Mask annotation time with the RDE

In the RDE, mask annotation works by first annotating a set of smartly selected keyframes and then automatically propagating the masks from the keyframe to the rest of the video. In a final step, propagation errors may be corrected, which can be necessary for complex scenes. In the following we report statistics on keyframe annotation.

Out of the total amount of 309498 frames in the videos used only 1341 are keyframes, that is only 0.43% of the total amount of frames that need to be explicitly annotated.

Below, we report per-keyframe annotation times for the dataset used to train our detectors.
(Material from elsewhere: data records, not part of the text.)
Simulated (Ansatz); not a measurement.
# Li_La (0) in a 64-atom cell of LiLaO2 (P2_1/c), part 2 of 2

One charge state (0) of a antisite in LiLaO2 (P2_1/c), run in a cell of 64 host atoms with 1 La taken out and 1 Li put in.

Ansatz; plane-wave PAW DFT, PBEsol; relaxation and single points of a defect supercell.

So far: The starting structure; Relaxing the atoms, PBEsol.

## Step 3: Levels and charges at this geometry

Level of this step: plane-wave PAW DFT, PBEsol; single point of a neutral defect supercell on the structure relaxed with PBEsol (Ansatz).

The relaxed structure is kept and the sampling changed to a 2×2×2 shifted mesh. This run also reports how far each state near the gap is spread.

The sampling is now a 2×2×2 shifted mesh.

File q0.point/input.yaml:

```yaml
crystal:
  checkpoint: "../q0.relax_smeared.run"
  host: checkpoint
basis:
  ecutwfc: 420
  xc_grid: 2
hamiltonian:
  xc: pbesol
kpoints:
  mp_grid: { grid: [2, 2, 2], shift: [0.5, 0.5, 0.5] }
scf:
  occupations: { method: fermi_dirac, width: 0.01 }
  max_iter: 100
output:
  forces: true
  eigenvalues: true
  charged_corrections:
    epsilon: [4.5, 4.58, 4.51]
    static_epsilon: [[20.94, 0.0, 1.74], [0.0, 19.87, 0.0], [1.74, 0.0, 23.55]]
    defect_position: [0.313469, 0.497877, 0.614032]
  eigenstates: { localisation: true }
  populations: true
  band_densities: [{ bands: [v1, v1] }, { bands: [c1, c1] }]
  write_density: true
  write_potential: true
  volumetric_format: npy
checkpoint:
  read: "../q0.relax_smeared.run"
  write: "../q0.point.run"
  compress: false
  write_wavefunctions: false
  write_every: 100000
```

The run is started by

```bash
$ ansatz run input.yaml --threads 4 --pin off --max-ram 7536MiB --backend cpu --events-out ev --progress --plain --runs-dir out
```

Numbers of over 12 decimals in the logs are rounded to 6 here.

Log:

Table 1: Annotation time statistics with the RDE
Mean per keyframe annotation time [s] (±std)	Median per keyframe annotation time [s] (±mad)	Mean number of keyframes annotated per minute of video (± std)
161 ± 129	120 ± 46	7.59 ± 2.14

Dataset splits

For detector training, we make use of two different splits of the dataset.

The first split consists of 66 videos for training and 28 for validation. It contains videos of different coffee machines in different environments. We trained on this dataset to show the achievable accuracy obtained when using high quality annotations from a diverse dataset. In the following, we reference this dataset as the “high diversity dataset”.

Images: high diversity dataset examples

The second split consists of 29 videos for training and 13 for validation. It contains videos of a single coffee machine model (Nespresso Vertuo Pop), but in different environments. Training on this dataset shows the accuracy one can achieve by training on highly specific data. In the following, we reference this dataset as the “specific dataset”.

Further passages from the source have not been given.